Plays Well With Others

Irresponsible Journalism…

Tuesday night, Wifey™ and I were flipping through channels and got sucked into the CNN report that the trapped miners had been found alive. We watched reporter after reporter, including Geraldo, report that 12 of the 13 miners were alive and, miraculously after 41 hours, would be walking to the church were their families were waiting. Sounded too good to be true, but all of these seasoned, fact-checking reporters were saying the same thing. We figured that by the morning, the trapped miners would be on the Today show laughing about their ordeal.

If we’d stayed up, we’d have heard that three hours later that miraculous news would turn to grief and despair. Instead of one death and twelve miracles, it turned out to be one miracle and twelve deaths. Not to mention a host of families wanting a lot of answers. We should have known when we saw Geraldo out there that something would go wrong.

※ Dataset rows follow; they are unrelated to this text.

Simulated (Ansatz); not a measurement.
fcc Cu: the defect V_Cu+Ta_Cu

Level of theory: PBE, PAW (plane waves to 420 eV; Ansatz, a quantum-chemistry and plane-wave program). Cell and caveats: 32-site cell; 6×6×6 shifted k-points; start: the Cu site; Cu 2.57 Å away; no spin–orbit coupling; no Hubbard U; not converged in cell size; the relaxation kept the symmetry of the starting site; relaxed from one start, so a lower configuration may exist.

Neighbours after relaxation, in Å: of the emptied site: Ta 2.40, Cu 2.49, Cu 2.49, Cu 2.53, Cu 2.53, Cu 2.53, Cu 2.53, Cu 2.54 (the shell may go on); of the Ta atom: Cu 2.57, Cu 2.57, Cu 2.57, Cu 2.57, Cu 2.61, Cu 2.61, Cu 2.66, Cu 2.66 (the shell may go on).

The question I have is how did the media perpetuate this? Supposedly, word came from the command center unofficially through cellphone conversations and spread to the families, which then spread to the reporters willing to grab onto any nugget, any scoop and then toss it on the air without checking at all with the actual rescue teams to find out if there was any truth. Blame also goes to the mining company for not putting a stop to the reports immediately, instead waiting three hours before giving the bad news.

My main problem is with the irresponsible journalism though. Within a three hour timeframe, they had more than enough time to do some fact checking or at the very least put up constant disclaimers that they hadn’t received official word and that it was just speculation. Unfortunately our media has become more of a game than a source for information. They’re all in such a rush to have the scoop, to be the first, that they don’t follow their basic fact checking rules first. It’s not the first time either. Anyone remember when Gore won the election with Florida’s votes? And then Bush won? And then it was undecided? Yeah. Oh and on 911 when the Capital had been blown up and all of the Senators were dead. Yeah. Again, the media at it’s finest.

The problem is that when something big is going down, the first thing Americans do is to turn on their televisions. And during those times, it’s the media’s responsibility to shut down the showmanship and just to deliver the facts. The facts that have been thoroughly checked so as to avoid false hope or false despair. I understand that during a crisis it’s not always easy to do a thorough investigation prior to a news report, but at the same time, sometimes it’s better to say nothing than to say something that just isn’t true. I’d be more willing to wait an hour for correct news, than to hear something immediately that may or may not be true.

I’m sure these eleven families right now are thinking the same thing. One family knew from the beginning that their relative had passed away immediately and one family was saved the news that their relative had passed on—eleven others didn’t get so lucky. They’d have been better off hearing nothing, since they were already prepared for the worst. Now the media, the governor and the mining company have a lot of answering to do.